Price of the wheel set/ price for F/ price for R/ price of wheel set he is testing.
  • 3 0
 The wheelset starts at $2,250 (Front wheel for $1,015 and Rear wheel for $1,235), but the wheelset they tested is $2,515.
  • 2 1
 @tjjameson: Oh!!! DERP... I didn’t realize it was a dash and not another bullet point. Doesn’t show well on my iPhone.
  • 6 0
 @Crazy-Moose: Still... I’m poor.
  • 3 0
 @Crazy-Moose:
Phew the savings!!!!
  • 7 1
 Can someone who knows their shit chime in what the advantage of having only one pawl engage to get the number of poe? Doesn’t that put a lot of stress on this pawl compared to a load that is distributed among several contact points?

And if it’s mostly a thing of how many teeth there are on the outside ring why don’t we see more hubs with this absurd number of poe, or why are hubs with more poe more expensive?

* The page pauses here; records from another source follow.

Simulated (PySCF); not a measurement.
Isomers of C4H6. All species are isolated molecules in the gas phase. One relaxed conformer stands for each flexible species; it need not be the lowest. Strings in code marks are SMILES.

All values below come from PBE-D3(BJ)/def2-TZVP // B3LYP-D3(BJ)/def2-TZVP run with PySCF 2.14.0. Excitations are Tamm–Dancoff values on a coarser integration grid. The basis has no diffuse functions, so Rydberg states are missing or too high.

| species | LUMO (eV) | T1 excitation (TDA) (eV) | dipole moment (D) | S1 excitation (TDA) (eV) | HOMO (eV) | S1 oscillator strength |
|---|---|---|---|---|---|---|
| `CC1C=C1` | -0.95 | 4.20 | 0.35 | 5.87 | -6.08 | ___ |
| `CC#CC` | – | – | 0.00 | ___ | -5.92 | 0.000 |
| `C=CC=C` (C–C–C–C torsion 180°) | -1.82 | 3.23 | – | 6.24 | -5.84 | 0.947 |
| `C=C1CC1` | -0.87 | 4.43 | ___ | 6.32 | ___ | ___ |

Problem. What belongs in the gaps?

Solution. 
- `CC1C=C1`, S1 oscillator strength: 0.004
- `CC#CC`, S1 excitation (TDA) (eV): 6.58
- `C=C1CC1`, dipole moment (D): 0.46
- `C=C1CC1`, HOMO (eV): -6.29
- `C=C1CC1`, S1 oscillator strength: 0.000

And lastly, doesn’t such a small angle between poe increase the effect of pedal kickback a lot?
  • 17 2
 "You have one leading pawl that starts to take the load or force from pedaling, but because the pawls are phased close together and the tooth count is so high, as soon as you apply torque to the system, or pedal, a second, third, and fourth pawl will start to take some of the torque load and evenly distribute the load. It utilizes the inherent flex in the drive system to transfer the torque and ensure that a single pawl will never take the entire load. This is where Industry Nine claim that their system has an advantage over a traditional pawl system that can’t limit that flex - they say it limits and minimizes wear and tear on the system and provides a more consistent ride."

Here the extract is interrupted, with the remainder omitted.